World News
Still No Mention of Shipping in New Thursday Draft of COP21 Climate Deal
The latest revised draft of the COP21 global climate deal released late Thursday still does not contain any references to shipping.
"The EU won't be happy with this, but for the second time shipping and aviation - responsible for around 5% of global emissions but growing rapidly - have been left out of the draft Paris deal. It seems unlikely at this stage that they will reappear," blogged UK media outlet The Guardian.
Spanish Environment Minister Miguel Arias Cañete, meanwhile, tweeted: "Shipping and aviation MUST be included the final deal. These sectors can't be off the radar."
The view was echoed by Adrian Ramsay, Chief Executive of the Centre for Alternative Technology (CAT) who added that, "if not included in the agreement we could see continued large growth in these emissions which will undermine efforts to reduce emissions elsewhere."
Green group Transport & Environment (T&E) tweeted, "#Ships & #planes were kept out of new #COP21 text. No chance of staying below 1.5C without addressing them."
The European Union meanwhile was also scathing of the development, or lack thereof, saying it betrayed "unacceptable levels of low ambition."
Discussions in Paris over the deal, which has not yet been finalised, are now expected to run on until Saturday - a day later than planned.
"Things are moving in the right direction," said French Foreign Minister Laurent Fabius, with compensation for nations most affected by climate change understood to be the biggest issue still to be resolved.
A previous December 5 draft of the agreement had originally included wording calling for the "limitation or reduction of greenhouse gas emissions from international aviation and marine bunker fuels," but as Ship & Bunker previously reported, that text and any other mention of the sectors was absent as of Wednesday's draft.
That triggered the European Community Shipowners' Associations (ECSA) Thursday to call for shipping to be reintroduced into the deal, while green group T&E said it "fatally undermined the prospects of keeping global warming below 2°C."

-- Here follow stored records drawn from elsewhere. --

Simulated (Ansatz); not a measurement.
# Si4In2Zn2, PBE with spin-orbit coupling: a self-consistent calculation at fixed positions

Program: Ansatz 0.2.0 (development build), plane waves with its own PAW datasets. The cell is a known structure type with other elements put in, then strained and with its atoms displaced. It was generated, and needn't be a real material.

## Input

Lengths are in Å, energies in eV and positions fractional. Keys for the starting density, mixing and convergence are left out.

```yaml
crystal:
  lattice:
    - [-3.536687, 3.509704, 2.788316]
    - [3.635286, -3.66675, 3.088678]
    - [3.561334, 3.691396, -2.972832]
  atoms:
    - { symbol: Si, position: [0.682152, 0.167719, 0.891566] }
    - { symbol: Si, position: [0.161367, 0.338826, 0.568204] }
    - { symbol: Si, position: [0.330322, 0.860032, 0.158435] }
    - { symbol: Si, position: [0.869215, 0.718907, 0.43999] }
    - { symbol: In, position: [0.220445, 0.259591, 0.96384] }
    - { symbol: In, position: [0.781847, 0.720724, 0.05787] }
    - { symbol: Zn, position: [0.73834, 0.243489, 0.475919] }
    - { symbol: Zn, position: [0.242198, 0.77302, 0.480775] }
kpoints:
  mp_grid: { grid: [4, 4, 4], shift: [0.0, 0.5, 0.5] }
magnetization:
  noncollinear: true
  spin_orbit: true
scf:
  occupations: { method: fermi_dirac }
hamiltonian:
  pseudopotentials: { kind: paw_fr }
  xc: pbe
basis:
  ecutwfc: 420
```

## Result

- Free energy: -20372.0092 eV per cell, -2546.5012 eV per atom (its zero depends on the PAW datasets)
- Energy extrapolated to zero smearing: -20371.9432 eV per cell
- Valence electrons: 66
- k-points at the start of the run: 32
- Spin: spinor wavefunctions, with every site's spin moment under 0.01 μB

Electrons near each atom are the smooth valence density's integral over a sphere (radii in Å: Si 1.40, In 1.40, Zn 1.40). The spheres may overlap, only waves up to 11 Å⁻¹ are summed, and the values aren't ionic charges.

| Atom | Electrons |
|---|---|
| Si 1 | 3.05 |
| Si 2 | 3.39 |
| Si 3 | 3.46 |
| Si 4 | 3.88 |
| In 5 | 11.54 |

However the International Chamber of Shipping (ICS) echoed its earlier sentiments that shipping was more than capable of continuing on its path of reducing emissions under the guidance of the IMO, and that the exclusion of shipping from the deal is "unlikely to inhibit the aspirations of governments" to reduce the sector's emissions.
Last month ICS said that "aggressive" fuel efficiency efforts being implemented by the global shipping industry, coupled with CO2 reduction measures by the IMO, are capable of delivering "far more ambitious" reductions in CO2 emissions than current government targets.